Women’s History Month: Edwardian Public Toilets and Social History
The Museum is rightly proud of its Edwardian public conveniences. When you look at the pictures of the sad, dilapidated building in Caversham and then at the smart, useful toilet block as it now is, with its wonderful Edwardian detail, you realise exactly what it is that the Museum achieves. However, more than this, the building represents a much greater issue in our social history. Had it been erected a few years earlier, there would have been no need for the ‘WOMEN’ sign because public toilets were generally not provided for women in Victorian Britain.

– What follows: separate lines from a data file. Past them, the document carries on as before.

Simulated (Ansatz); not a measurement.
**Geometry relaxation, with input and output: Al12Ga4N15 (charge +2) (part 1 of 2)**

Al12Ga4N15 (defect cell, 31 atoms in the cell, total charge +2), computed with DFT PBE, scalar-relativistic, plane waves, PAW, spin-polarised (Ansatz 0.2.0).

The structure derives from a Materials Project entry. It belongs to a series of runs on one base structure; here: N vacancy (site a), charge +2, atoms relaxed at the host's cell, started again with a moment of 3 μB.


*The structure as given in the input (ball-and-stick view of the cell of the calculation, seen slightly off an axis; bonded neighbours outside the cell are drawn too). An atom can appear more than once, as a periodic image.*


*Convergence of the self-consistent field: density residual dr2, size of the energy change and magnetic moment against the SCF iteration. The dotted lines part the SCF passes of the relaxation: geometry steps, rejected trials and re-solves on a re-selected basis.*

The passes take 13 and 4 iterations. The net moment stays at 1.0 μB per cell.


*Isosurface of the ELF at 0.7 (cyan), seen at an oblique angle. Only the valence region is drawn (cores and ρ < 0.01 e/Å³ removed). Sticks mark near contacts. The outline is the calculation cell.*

Public conveniences began to be provided from 1851 onwards, largely following the Great Exhibition held in that year, but they were only for men. One explanation is that this was because women were too modest to answer the call of nature when away from home; certainly at this time they were seen very much as living in the ‘private sphere’, staying at home, submissive to their husbands.
However, the lack of public toilets greatly affected the extent to which women could leave their houses. They had to plan their excursions to include areas where they could relieve themselves and so often travelled no further than the homes of family and friends. This is sometimes referred to as the ‘urinary leash’, a form of control of women’s activities.
From the 1850s onwards, the Ladies Sanitary Association campaigned for the provision of women’s toilets. They had some success as women’s toilets slowly began to be opened throughout Britain. Interestingly, some of the first were opened in the West End of London in the 1880s to allow women to shop for longer. However, erection of women’s public toilets was often opposed by men who objected to them being placed next to men’s toilets and sometimes took to sabotaging them. It was not until the advent of the First World War, when women began to work in the public sphere that the provision of women’s toilets really began to be taken seriously.
Written by Paula Lacey, Museum Volunteer
As we look back on this period of social change in the Edwardian era it would be easy to think that the provision of public toilets is no longer an issue. In 2021 it was estimated that Britain had lost over 50% of its public toilets in the past 10 years. The Victorian ‘urinary leash’ that kept women near to home due to the lack of public toilets is still relevant today and now affects a wider group of people. We may find that both men’s and women’s public toilets become a rare sight over the next few decades.